This is one in a series of posts about finding the MMP gods and goddesses in Minoan art. Find the full list of blog posts in this series here

Today we're looking for the bull-god Zagreus in Minoan art. In MMP, we consider Zagreus to be an aspect of our god Tauros Asterion. So obviously, we're going to look for images of bulls. But what kinds of images? When we go looking for Tauros Asterion in Minoan art, we seek out naturalistic/realistic images of bulls. When we're in search of the Minotaur (another aspect of Tauros Asterion), we look for shape-shifting depictions of half-man, half-bull creatures. So how do we know when we've found Zagreus?

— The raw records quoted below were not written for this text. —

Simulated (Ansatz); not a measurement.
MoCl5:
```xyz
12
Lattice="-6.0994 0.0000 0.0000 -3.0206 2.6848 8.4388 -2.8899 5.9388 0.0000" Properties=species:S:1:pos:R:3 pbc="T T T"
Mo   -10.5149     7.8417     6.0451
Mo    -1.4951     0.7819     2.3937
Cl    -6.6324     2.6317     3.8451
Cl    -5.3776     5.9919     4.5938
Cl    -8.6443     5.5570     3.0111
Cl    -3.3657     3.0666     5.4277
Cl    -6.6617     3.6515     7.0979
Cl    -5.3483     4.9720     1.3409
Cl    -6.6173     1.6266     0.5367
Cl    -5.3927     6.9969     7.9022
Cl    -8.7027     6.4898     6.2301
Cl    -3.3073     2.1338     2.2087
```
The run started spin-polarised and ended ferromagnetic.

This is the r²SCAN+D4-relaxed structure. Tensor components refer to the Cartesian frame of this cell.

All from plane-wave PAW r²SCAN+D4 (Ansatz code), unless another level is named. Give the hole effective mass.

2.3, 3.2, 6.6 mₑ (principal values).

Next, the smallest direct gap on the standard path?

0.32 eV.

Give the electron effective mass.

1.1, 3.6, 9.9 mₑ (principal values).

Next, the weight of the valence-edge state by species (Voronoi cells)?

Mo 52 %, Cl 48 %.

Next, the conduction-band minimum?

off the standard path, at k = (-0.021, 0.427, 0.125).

Zagreus is the bull who comes wreathed in flowers in the spring - which happens to be the time of the grain harvest in the Mediterranean and the associated ancestor and Underworld work. Zagreus is a shamanic god, a psychopomp who descends to the World Below to safeguard the spirits of the dead. It's likely that bulls or bull calves were sacrificed in his honor in Minoan Crete.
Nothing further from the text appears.